As our second in a series of “Forging Process Innovations” blog posts, we’ll look at the application of forging preforms that are made using Powder Metallurgy and Additive Manufacturing processes. Unlike traditional manufacturing processes that produce shapes by taking material away, Additive manufacturing (AM) creates 3-dimensional structures by adding thousands of layers which combine to create a net shape or near-net shape. For metal part manufacturing, the AM process uses Powder Metallurgy or wire somewhat like MIG welding, typically with electron beam, laser-based sintering or fusion for deposition of metallic layers.

While Powder Metallurgy (PM) manufacturing processes have become increasingly common for production of non-structural metal components, inherent voids and microstructural discontinuities from the PM and “welding” processes can be a limiting factor for attaining strength and durability needed in critical structural components. The use of AM in making forging preforms combines the flexibility and efficiency of near-net-shape manufacturing with the strength and durability properties of wrought manufacturing processes.

The controlled deformation of the forging process removes porosity and voids in the PM preforms, also adding directional properties for strength, ductility, and resistance to impact and fatigue that wouldn’t be possible with AM alone. In many alloys, deformation energies help drive dynamic recrystallization in subsequent thermal treatment.

Successful PM/AM Preform Forging Applications
This preforming process has been used successfully by Federal-Mogul to manufacture steel connecting rods and brackets in “green form”, with the forging process used to densify and improve mechanical properties. Arconic is also using AM preforms to manufacture titanium wing spars. Through powder blends of preforms, the subsequent forging process is reducing component input weight by one half to two thirds for critical structural aerospace components.

Other non-ferrous uses of powder metallurgy or additive manufactured preforms include aluminum applications, where forging is a faster alternative to Hot Isostatic Pressing to achieve reduced porosity, increased density, and true wrought properties in aluminum metallurgy.

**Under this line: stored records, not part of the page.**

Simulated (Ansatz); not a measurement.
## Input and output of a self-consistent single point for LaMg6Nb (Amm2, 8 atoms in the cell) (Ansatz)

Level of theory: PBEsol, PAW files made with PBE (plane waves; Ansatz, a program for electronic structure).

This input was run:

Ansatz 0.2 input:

QC Forge Impeller Preform Development
QCF is currently actively involved with PM manufacturers in the development preform processes for forging larger aluminum impellers that were previous manufactured in steels. For use in both cold and hot side turbocharger applications, this forging innovation promises reductions in both weight and cost of impellers used in microturbine power generation systems or small aero engines.